I have worked for Signature Bank for a few years before its collapse, but I have been a socialist and member of International Socialist Alternative (ISA) much longer. Like most workplaces under capitalism, workers are at the mercy of their bosses, who hold the fate of our livelihood in their hands. Former Signature Bank employees are now in the midst of a transition process that has no exact timeline, and we have no real assurance of our long-term employment stability. We continue to hear that it is all “business as usual,” and “just continue to do what you’ve been doing” in the midst of all this chaos is the assurance we get from new senior management. 

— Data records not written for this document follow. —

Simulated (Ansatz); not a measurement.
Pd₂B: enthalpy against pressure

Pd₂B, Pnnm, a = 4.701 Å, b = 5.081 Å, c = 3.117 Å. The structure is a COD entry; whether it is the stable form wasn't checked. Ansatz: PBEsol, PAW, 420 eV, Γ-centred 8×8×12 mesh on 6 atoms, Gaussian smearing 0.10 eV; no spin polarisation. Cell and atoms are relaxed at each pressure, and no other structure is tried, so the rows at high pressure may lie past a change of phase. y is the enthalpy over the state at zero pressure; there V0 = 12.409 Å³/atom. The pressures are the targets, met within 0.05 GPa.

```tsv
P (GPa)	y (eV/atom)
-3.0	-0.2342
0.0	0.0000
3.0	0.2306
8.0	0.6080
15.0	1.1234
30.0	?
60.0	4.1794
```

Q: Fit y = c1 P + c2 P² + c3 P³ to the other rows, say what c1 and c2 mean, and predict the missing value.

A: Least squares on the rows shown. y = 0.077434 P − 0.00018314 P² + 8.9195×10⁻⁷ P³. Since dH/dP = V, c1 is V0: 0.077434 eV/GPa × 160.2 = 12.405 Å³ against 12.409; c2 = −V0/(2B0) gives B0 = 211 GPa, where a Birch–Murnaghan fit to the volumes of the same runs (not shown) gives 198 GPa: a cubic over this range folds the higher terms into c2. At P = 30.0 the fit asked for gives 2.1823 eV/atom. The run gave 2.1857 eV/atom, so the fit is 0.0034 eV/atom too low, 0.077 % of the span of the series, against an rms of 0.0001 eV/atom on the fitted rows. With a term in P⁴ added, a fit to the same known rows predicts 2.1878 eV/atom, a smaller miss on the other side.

Many people have a negative opinion of banks — and believe me, rightly so! I think what is overlooked frequently are the workers like myself, who because of the decisions and risky ventures of a few greedy capitalists, now face the uncertainty of whether or not we can expect job security in the long term. 

Corporate media usually reports on the banking industry’s “success stories” of executive bigwigs. Signature Bank was one of the success stories not too long ago: A small bank turned midsized with a special focus on one-on-one relationship building and a direct line to your banker. It was this “people-centric” approach and business model that gave Signature Bank its rise to prominence. A Bloomberg article sums up neatly what it was like working for Signature Bank back when it was starting:

“Former executives and investors describe an outer-borough, scrappy, blue-collar group of New York Bankers. It was a place with ambition but not prestige, where branding was an afterthought and the CEO thought art on the walls was a sign of complacency.”

Capitalism rewards risky business. It doesn’t care if it’s detrimental to the environment, exploits, or violently displaces poor people for luxury condos. Capitalism will reward this barbaric behavior because the end goal is always to maximize profits. 

Signature Bank maximized its profits, took risks, and in the course of two weeks: 1. it has been bailed out by the government and taken into receivership, and 2. the FDIC has gone into agreement with Flagstar Bank (a subsidiary of New York Community Bank) at a discounted price to buy a portion of the Signature Bank loan portfolio.

Some will cry crocodile tears at the losses suffered by the bank’s founders. Working people will care that Signature Bank was invested in rent-controlled housing in New York City. As of now, the impact on this is unclear, with the potential to put more pressure on landlords who are already searching for ways to profit from high rents. 

There are many factors that led to Signature Bank’s collapse. 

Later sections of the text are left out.